Andrew Tate, who used his platform as a popular champion kickboxer to draw the attention of Donald Trump and his son Donald Trump Jr. is currently sitting in a jail in Romania on charges of alleged human trafficking and rape, and it appears, based on the home where he was living in shows no signs of the wealth and glamorous lifestyle he boasted about to his millions of followers on social media.
That is the conclusion of the Guardian’s Paul Kenyon who visited the now-empty estate of Tate which raises questions about exactly how much he is worth with Kenyon writing, Tate “might have boasted” about having made “billions” but that doesn’t seem to be the case.
After taking a tour, the Guardian columnist wrote, “We pull up on a patch of waste ground beside Tate’s home in the Pipera district of Bucharest, a mix of aspirational new villas and ugly post-communist blocks. Stray dogs bark in the distance. The gate is suitably masculine: heavy, black and sliding. The door into the compound looks like it might be bomb proof. Tate’s not there of course, but two of his heavies dressed in black suits patrol a modest pool, where I’ve seen Tate posing shirtless in online images,” before adding, “Go around the side and you realise Tate’s home is less Hollywood hideaway and more like a rundown meat factory. Faux brickwork, dripping gutters, dark windows. There’s a pile of rubble where you’d expect the garden to be, and a broken Ikea lamp. Given the billionaire hype, and his regular postings about his private jets, ocean-going yachts, and his fleet of supercars, Tate’s residence is somewhat underwhelming.”
As Kenyon notes, Tate and his followers have asserted that he has to keep a low-profile because of his notoriety, but that doesn’t explain the squalor he appears to have been living in.
Add to that, he notes, Tate’s claims of having an interest in casinos that generates him $1 million a month — but that doesn’t appear to stand up to scrutiny either.

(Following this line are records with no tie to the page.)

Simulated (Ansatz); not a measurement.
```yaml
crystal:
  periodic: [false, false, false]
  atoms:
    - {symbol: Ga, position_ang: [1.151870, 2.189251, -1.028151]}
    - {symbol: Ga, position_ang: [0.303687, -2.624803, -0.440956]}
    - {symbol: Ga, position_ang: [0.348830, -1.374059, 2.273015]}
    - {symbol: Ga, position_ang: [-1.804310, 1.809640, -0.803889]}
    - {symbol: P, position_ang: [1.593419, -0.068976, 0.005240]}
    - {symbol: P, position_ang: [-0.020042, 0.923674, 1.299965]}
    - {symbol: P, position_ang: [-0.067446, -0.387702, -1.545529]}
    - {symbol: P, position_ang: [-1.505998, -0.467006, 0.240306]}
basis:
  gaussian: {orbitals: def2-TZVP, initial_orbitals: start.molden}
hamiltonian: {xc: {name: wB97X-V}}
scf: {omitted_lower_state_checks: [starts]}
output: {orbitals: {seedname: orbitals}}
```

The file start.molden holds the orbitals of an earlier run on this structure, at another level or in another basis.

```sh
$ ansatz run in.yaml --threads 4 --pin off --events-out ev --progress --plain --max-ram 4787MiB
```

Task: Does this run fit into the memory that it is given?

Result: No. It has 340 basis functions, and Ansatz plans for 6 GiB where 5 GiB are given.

“Tate says he owns a chain of 15 casinos and that they earn him $1m a month. Well, apparently not, according to the company records in Bucharest. We search high and low, and find no evidence that he owns a single casino. Not of the Bond and martini variety, at any rate,” he wrote adding, “There is a weak historical link to a chain that operates slot-machine arcades, end-of-the-pier stuff. Yes, they’re known as casinos in Romania. But they’re not. That company is currently under investigation for alleged extortion and organised crime involving the Romanian mafia.”